I like to watch videos that people share of their kids responding to certain questions they are asked. I get a real chuckle out of some of them. I actually included many such funny comments in the back end of my children's book "The Day I Gave Mad Away."


I was recently watching one of those funny videos where the dad was filming his 4 year old daughter coming in from the backyard. She said to her father "There's a friggin' mouse in the back yard."


Now, on the surface, that seems funny, right? And it is, in a certain respect. However, we need to dig a little deeper here to see just what's going on when a child comes up with such a comment. I am not trying to be a downer here. I am working to illustrate a certain point.


I have had parents act shocked hearing certain things come out of their child's mouth, when I have heard the very same thing come out of theirs. Of course, children don't just learn from their parents. They learn from their friends, their teachers, their caregivers and so on.


Now, when I say learn, I really mean mimic. Children learn through living example - they mimic what they hear. They mimic tones of voices and facial expressions. They mimic negative reactions. They mimic everything. So what we call "originality" in our kids is really a hodge-podge mixture of mimicked traits and expressions. There may be a certain originality and uniqueness to that mixture in every child, wherein no other child has the exact mix of mimicry as they do, but if we look closely at it, we can see that there isn't anything truly original about them at all. How can anything borrowed be original? Mimicry is borrowing. Original means "first - present or existing from the beginning?"


It should be shocking to us when we hear something like that 4-year old child saying "friggin mouse." It should shock us to the core of ourselves as in "My God, what else have they picked up from me?" We have no idea until they say that darndest thing. Why? Because most of the time, we aren't aware of ourselves when we speak. We aren't aware that our child is absorbing not only everything that comes out of our mouths, but every facial expression, and every negative reaction. And I mean every. That's not an exaggeration.

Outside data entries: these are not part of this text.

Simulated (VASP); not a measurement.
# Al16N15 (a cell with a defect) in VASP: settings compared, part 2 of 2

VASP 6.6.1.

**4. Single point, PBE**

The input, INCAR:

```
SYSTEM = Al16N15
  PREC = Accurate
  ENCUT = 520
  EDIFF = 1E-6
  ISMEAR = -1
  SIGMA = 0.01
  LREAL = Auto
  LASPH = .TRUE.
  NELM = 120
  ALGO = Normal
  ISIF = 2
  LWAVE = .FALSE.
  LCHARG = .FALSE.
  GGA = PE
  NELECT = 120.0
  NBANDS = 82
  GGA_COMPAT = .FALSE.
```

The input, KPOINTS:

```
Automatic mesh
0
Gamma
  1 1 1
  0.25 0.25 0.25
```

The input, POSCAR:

Kids Say What Has Been Said. Kid's Act What What Has Been Acted.


One of my very first blogs was about the importance of owning our own attention. If you haven't read that blog, I encourage you to do so. Without the proper use of our attention, all that we can become is a Master of Mimicry. We can't bring anything new into this world that desperately needs it.


As a parent, if I am fully attentive in my child's presence, I am aware of what my face is doing, if there is tension in it. I'm aware of the words that are coming out of my mouth so that those words are not harmful in any way. I'm aware of everything that is moving through me inwardly that may be pressuring me to move fast, say that unkind thing or give "that look".


We all came into this world with rules that we didn't give ourselves. And because we haven't questioned those rules, we continue to do the darndest thing...the repetitive thing, the mimicked thing...


Imagine giving your child a new set of rules that will make them a truly unique and original individual as they were intended to be.


Presence is the only way to give our children something new in their life. Why is that? Because when we do the same old thing, react in the same old way, say the same negative comments, blame others for the way that we feel, turn to ourselves for answers to what ails us, things never change. Clearly, we can see that.


When we agree to be present with our child, that "same old reaction, that same old comment, that same blame game, etc. is sacrificed by waiting instead for a new answer from a level of consciousness above ours. The old things must pass before anything new can be received, otherwise we continue to feed the same old, same old.


Be a warrior and raise a truly original and unique child. That would be the true darndest thing.